Question

A baker knows that the daily demand for strawberry pies is a random variable that follows the normal distribution with a mean of 31.8 pies and a standard deviation of 4.5 pies. Find the demand that has an 8% probability of being exceeded.

Answer 1

A demand of 38.1225 pies has an 8% probability of being excedeed.

Explanation:

Problems of normally distributed samples can be solved using the z-score formula.

In a set with mean
`\mu` and standard deviation
`\sigma`, the zscore of a measure X is given by:

`Z = (X - \mu)/(\sigma)`

The Z-score measures how many standard deviations the measure is from the mean. After finding the Z-score, we look at the z-score table and find the p-value associated with this z-score. This p-value is the probability that the value of the measure is smaller than X, that is, the percentile of X. Subtracting 1 by the pvalue, we get the probability that the value of the measure is greater than X.
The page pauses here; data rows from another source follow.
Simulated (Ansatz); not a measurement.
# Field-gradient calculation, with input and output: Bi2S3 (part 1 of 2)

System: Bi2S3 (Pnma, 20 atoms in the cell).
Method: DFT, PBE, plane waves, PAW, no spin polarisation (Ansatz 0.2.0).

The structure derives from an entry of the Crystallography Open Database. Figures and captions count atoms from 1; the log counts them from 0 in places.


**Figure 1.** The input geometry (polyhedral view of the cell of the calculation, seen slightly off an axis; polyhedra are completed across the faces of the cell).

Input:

In this problem, we have that:

`\mu = 31.8, \sigma = 4.5`

Find the demand that has an 8% probability of being exceeded:

This is the value of X when Z has a pvalue of 0.92. So it is X when Z = 1.405.

`Z = (X - \mu)/(\sigma)`

`1.405 = (X - 31.8)/(4.5)`

`X - 31.8 = 1.405*4.5`

`X = 38.1225`

A demand of 38.1225 pies has an 8% probability of being excedeed.

Answer 2

The demand for strawberry pies that is exceeded with a probability of 0.08 is 38.1230 strawberry pies.

Explanation:

A normal random variable with mean Mu = 31.8 and standard deviation sd = 4.5, is standardized with the transformation:

Z = (X - Mu) / sd = (X - 31.8) / 4.5

For a probability of 0.08, P (Z > k) = P ([(X - 31.8) / 4.5] > k) = 0.08.

P (Z > 1.4051) = 0.08, thus, k = 1.4051

Now, if k = [(X - 31.8) / 4.5], then X = 4.5k + 31.8 = 4.5 (1.4051) + 31.8 = 38.1230.

The demand for strawberry pies that is exceeded with a probability of 0.08 is 38.1230 strawberry pies.